A lot of you guys make your living selling technology in the advertising and marketing technology space. It’s a great and noble occupation, but not for everyone. Our industry moves very fast, and software is always a stutter step behind. We are trying to solve problems for big brands and media companies, and a lot of what we sell sounds pretty much the same as the competition. Even if you truly have the best product, it’s really hard to get people’s attention. When you finally get it, it’s very hard to truly differentiate yourself and your products. In first meetings and big pitches, you have to leave the meeting accomplishing three basics: your potential customer should like you enough to work with you, trust you to do the work, and believe that your company can solve their problem.
In first meetings and big pitches, you have to leave the meeting accomplishing three basics: your potential customer should like you enough to work with you, trust you to do the work, and believe that your company can solve their problem. Like, trust and belief are pretty simple asks—but very hard to establish in meetings.
Does your typical one-hour meeting look like this?
- Get the monitor set up and internet access established (10 minutes)
- Go around the room with introductions (5 minutes)
- Salesperson introduces the meeting and explains why you are there (10 minutes)
- Salesperson gives the standard “about the company” pitch (15 minutes)
- Subject matter expert talks about some use cases and benefits (20 minutes)
- Demo (0 minutes. Oops. No time left for demo).

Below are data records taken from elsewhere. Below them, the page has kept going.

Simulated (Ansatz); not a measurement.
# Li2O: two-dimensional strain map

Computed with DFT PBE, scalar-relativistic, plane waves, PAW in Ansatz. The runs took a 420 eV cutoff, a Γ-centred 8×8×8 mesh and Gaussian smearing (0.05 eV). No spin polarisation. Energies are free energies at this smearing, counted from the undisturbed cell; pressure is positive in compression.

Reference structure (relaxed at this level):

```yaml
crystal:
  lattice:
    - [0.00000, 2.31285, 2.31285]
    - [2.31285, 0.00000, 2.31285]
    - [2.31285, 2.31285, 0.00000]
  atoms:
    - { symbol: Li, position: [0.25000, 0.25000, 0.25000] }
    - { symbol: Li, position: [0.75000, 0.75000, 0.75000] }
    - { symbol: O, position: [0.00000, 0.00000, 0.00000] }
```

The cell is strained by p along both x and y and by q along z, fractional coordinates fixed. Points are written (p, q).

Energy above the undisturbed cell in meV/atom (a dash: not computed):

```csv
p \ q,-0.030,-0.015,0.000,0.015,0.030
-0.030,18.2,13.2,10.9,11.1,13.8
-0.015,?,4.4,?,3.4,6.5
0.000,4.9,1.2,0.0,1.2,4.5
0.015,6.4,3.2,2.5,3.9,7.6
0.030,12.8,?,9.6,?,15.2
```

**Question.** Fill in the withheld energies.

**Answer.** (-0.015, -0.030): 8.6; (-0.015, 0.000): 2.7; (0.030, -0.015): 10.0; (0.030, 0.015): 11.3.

I have been in many of these meetings as a potential buyer, and I have also presided over quite a few of these meetings. Some are better than others, but for the most part, they are pretty terrible. Here are four things you can change up for your next meeting.
Stop the Slides
Here’s what happens when you deliver a slide presentation. If you show a slide with text on it, your audience will start reading it. In fact, they will finish reading it way before you stop delivering the content, and then they start thinking about what they are going to do for lunch. Maybe you think you’ve built the most perfect slide ever…full of compelling content and gleaming with ideas? Well, perhaps you have but you’ve alienated half of the room; the slide is the perfect level for the folks who already get it, and way too technical for the newbies (or vice versa). The approach here is to use a good headline and a gigantic picture of something interesting. Show a hammer, elephant, or a guy jumping out of a plane. The internet is full of great options. “Why is there a picture of a guy jumping out of a plane?” your prospect wonders. Your potential client will listen to you until he figures it out.
Grab a Marker
In the technology space, we sell a lot of complicated stuff, and we have a lot of ‘splaining to do in meetings, to borrow the popular Desi Arnaz phrase. Many of our potential customers don’t really know how the Internet works, and that’s okay. A 23-year old media planner at an agency isn’t immediately required to grok the differences between data integration types, but they still have influence over considerable budget dollars. What they need is some education, and that’s where your friend the whiteboard comes in. Why do mediocre actors salvage their careers on the stage? Because it’s harder. You have to know your material, deliver your lines, and there’s nowhere to hide. People respect that, and they will respect you when you close your laptop, pick up a dry erase marker and start explaining what your technology does, why it’s different, and how it will solve a problem. Plus, the element of theater is fun. People know exactly what you are going to say when you deliver a slide, so you will likely be judged on your delivery and the cut of your suit. Pick up a marker, and you will be judged by the size of your brain.
Show, Don’t Tell
Similar to the educational nature of whiteboarding, there is magic in a good software demo. After explaining all of the wonderful problems you are going to solve over 40 minutes, you will likely have a highly skeptical audience. Every other vendor has rolled in and also promised to solve the age-old “right person, right message, right time” conundrum, and you are just the latest in the pack. Whenever there is an opportunity to go into the software and demonstrate exactly what you are talking about, you should take it. “Did you ask about my integration with Amazon? Great, let me pull that up in our UI and show you exactly what to do.” As an industry, we also seem to suffer from using solutions engineers as a crutch. Guess what? If you need a highly technical person to walk through a few screens, then your client just found out that you have a product that only his most technical people can use. That’s a gigantic loser. If you sell software, you should be capable of giving a basic UI demo.
People are people, and they communicate best with storytelling. You don’t need to be a latter-day Walt Disney at your next meeting, but you do have to be able to tell a story similar to this: “Ron from Big Company has the same exact problem you guys are having. We worked with Ron and his team for 18 months and figured out exactly how to solve it. Ron is now an SVP. Hey, we should get you out to lunch with Ron, and he can tell you all about it.”
An old boss used to tell me that a sale needs to get your client “paid or made” We can certainly help people get paid by saving the money through efficiency, and “make” their careers with a successful implementation. People love to hear that similar people are having the same issues, and they don’t want to feel left behind. By golly, if this was good enough for Ron at Big Company it’s good enough for me. A good story should be realistic, inspire, differentiate your technology—but also be referenceable.
Because they will call Ron.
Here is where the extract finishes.